They say that if you have one good friend in your life, you're truly blessed. I am extremely blessed as I have many friends, and quite a few good ones at that. But I have one best friend. I hate to use that label, because I think it excludes others. There's no other term to describe her, though, other than best. And even though I don't normally go around saying - Arista, my best friend, blah blah blah, most people in my life already know that she's the best.
(to my knowledge, she doesn't know my blog exists, as I haven't told anyone that I'm keeping this blog. But I hope if she ever finds this, she'll like the pseudonym I've chosen for her. Arista means best in Greek. And I think it's pretty.)
I've known Arista since we worked together at the mall over fifteen years ago. We worked at an uncool store, and whenever anyone would ask her where she worked, Arista always said the mall, like it was most supercool place to be.
I didn't immediately like her. I was a year older, and finished with high school. She was a high school senior and the first time I laid eyes on her, she came into the store wearing her cheerleader uniform with some of her teeny bopper friends. I think I even rolled my eyes after meeting her. After all, I was a college student!
Somehow though, we became friendly. There have been other friends of ours over the years that we've kept and lost, but somehow, we've always remained close.
How can I put into words a friend that sticks by you through diabetes, infertility (which is particularly isolating), infidelity, divorce, parenting, etc? There aren't enough words in the English language to describe our friendship.
Arista is the kind of person who would do anything for you. I strive to be the kind of friend she is to me. She's easy going, giving, accepting and forgiving.
Last fall, she called me and said that she wanted to throw me a birthday party. I was nearing the end of the divorce proceedings and it was such a horrible time. She and her husband (who I adore also) invited all my friends and family and threw an amazing party. It makes me cry just to think about it. In the midst of all my pain, there was a big bright spot thanks to her.

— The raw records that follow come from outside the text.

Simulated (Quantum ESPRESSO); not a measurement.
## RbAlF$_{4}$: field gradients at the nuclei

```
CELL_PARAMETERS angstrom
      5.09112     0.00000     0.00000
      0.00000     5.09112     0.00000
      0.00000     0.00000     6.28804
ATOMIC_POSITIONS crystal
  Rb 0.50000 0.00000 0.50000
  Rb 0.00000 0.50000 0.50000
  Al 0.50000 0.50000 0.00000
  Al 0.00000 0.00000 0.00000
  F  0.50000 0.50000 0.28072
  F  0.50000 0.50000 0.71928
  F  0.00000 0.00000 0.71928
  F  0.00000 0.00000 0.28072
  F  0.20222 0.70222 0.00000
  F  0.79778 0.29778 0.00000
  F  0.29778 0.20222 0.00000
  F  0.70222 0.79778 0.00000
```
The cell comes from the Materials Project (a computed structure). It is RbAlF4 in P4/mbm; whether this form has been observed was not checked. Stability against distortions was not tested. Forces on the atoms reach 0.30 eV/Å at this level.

Arista has a daughter who is five months younger than Lucian. We've had great fun being mothers together. I am her daughter's godmother, and it's the single greatest honor of my life. It's like I have a daughter too.
There's something so special about friends. Your family, well they're your family. You get stuck with whatever family you're given. Friends, though, you get to choose and that's what makes the relationship so beautiful: knowing that neither of you are forced to be together, that you're together just because you want to.